We do like to use authoritative phrases, don't we. What "international human rights standards" and, further down, "international anti-discrimination conventions"? Let's have 'em, I might have missed some while preparing for my exams in international law.
" Experts and reports highlight....." An appeal to authority - a rather nebulous one when dealing with ideologues and 'reports' that begin with foregone conclusions.
"Systemic racial discrimination against Māori" - question-begging. Who says there is any? Many/most of us would say it was more a matter of systemic racial favouritism.
This comment is chock full of question-begging balderdash that will no doubt bamboozle the uninformed and will no doubt appeal to the marxofascist pseudointellectuals who revel in this kind of verbal onanism. Everyone needs a hobby. But be warned that the initiated have long seen through it.

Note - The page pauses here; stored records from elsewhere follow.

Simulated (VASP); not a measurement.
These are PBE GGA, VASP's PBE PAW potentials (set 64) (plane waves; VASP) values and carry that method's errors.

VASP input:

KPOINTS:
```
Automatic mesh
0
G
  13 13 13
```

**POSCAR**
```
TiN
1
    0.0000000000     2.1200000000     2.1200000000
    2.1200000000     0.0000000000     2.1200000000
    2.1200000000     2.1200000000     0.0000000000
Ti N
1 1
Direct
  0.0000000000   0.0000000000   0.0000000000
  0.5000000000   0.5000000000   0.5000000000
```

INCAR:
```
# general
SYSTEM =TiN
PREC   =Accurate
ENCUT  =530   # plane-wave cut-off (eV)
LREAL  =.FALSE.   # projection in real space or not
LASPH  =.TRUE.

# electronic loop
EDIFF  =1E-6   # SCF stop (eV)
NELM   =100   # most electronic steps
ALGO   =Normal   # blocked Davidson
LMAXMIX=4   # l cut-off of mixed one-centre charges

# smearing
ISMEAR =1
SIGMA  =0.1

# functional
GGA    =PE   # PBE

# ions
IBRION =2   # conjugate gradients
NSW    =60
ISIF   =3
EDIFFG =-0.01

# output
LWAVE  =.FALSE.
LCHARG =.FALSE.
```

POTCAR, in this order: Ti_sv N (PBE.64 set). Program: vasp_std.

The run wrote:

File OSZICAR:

I assume Milton that AI gave you all those "facts"? I agree with Barend; show us real evidence.
Would love to know how much the taxpayer forked out for Moxon and the twelve others in her entourage for the total trip, including all travel, food and accommodation. (Bet dollars to donuts it wasn't economy class travel or hotels)
MOXON is NO Lady..... Needs to be tried for SEDITION
"Few discoveries are more irritating than those which expose the pedigree of ideas." (Lord Acton)
The Moxons should collectively or severally hand in their "Honourific" titles if they feel so aggrieved by "the system" that supports their gravy/grievance train. I am always intrigued to hear of "Maori health" as being exclusive to overall "human health". All our blood is red, n'est ce pas? We all breathe in and out, eat, excrete and reproduce by the same channels enacted by nature?
If Maori health is "lagging" behind a superimposed benchmark, then I would say, stop drinking alcohol, smoking, vaping and using banned substances, start exercising, encourage your kids to stay at school for a qualification, don't gamble, and above all, roll your sleeves up for a more prosperous future. Long-term handouts never helped anyone. Nor did being a gang member, which is an inter-generational curse. Choices, choices, choices.